Kubernetes kubelet nodeStatusMaxImages setting for Nublado#
The image prepuller in the nublado
application requires Kubernetes to keep track of a number of images and ensure each of those images are present on every node. This is required in order to provide a pleasant user experience, because the sciplat-lab
images are large and typically take 3-5 minutes to pull and unpack when they are not already present on a node.
The default Kubernetes settings can in some circumstances result in the nublado
failing to display images in its spawner menu, as well as the image prepuller running continuously.
Setting nodeStatusMaxImages#
The solution, described here, is to set the nodeStatusMaxImages
in the Kubernetes cluster’s kubelet config.

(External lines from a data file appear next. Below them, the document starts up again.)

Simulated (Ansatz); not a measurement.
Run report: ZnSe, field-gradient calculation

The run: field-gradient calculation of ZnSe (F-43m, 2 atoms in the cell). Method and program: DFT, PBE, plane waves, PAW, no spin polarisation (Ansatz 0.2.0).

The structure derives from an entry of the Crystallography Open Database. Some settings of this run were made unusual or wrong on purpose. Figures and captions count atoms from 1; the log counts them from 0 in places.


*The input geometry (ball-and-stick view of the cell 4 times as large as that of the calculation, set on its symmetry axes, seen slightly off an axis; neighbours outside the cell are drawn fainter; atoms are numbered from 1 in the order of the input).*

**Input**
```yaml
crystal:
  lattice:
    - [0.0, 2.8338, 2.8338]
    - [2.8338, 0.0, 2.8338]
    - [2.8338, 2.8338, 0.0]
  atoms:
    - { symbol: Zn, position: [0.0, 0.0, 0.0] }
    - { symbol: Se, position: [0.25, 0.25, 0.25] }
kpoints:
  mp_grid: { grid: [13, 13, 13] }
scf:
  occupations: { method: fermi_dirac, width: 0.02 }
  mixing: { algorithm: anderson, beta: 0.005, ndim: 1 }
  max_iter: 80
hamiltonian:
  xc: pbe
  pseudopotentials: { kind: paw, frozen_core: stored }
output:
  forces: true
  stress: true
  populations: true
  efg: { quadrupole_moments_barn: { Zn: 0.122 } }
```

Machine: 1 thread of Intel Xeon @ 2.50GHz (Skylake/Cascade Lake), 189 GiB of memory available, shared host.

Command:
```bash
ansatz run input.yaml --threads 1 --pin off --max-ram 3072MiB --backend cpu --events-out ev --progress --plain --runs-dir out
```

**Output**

The recommended remediation is to disable each node’s cap on nodeStatusMaxImages
by setting its value to -1
in the node’s kubelet configuration file. Typically this file is found at /var/lib/kubelet/config
. However, your Kubernetes deployment may have relocated it, you may be using a drop-in configuration directory, or you may be managing it with some other automation tool.
After editing the configuration file, you must then restart kubelet on each node.
Background#
The fundamental problem is that the Kubernetes setting nodeStatusMaxImages
is set to 50 by default. The only way to retrieve a list of which images are present on a node is to query the node, and look through its status.images
information.
In general, the Nublado prepulling strategy relies on the supposition that prepulled images are the freshest; that, eventually, people will stop using old images; and finally, when the disk pressure garbage collection threshold is exceeded, the images that have not been used in the longest time will be purged.
When the ephemeral storage is sized such that there is not room for very many sciplat-lab
images (but enough space to hold at least the full set that should be prepulled), and when sciplat-lab
is the most common image found on nodes, this generally just works with no further attention: the menu stays populated with the current images, and since they are prepulled, they spawn quickly when selected.
Disk pressure cleans up outdated images, and everything works as it should.
However, if the node has a large amount of ephemeral storage, and/or there is much non-Lab application use on the node, this can cause a problem for the prepuller: it is entirely possible for images that are indeed present on the node to not be in the first fifty images in the image list, and therefore not to be found when the prepuller determines which images need prepulling.
This has two consequences: first, the prepuller will be constantly scheduling images as it prepulls the ones it wants, because even though the image is already resident on the node, the prepuller does not, and cannot, know that. Second, these images, because the prepuller incorrectly believes they are not resident on all nodes, will not be visible in the JupyterHub spawner menu, although they will be available from the dropdown list.
Fortunately there is a simple fix: increase the kubelet nodeStatusMaxImages
setting. The default value of 50 should either be increased to something large enough that it’s implausible that that many images would fit into ephemeral storage, or set to -1
to remove the cap entirely. While disabling the cap could, in theory, make node status extremely large (which is the reason the cap exists in the first place), in practice it has never proven problematic in a Phalanx deployment. Those deployments have had at most hundreds, rather than thousands or millions, of container images on any given node, so the size of the status document has always remained modest.
Should you go the route of choosing a larger positive value for nodeStatusMaxImages
a reasonable rule of thumb is to pick a number one-third of the size of each node’s ephemeral storage in gigabytes. Thus if you had a terabyte of ephemeral storage, a nodeStatusMaxImages
of 350
would be a good starting guess. This value is also dependent on how broadly mixed your workload is, and how large the images for the other aspects of your workload are, which is why disabling the cap entirely is the initial recommendation.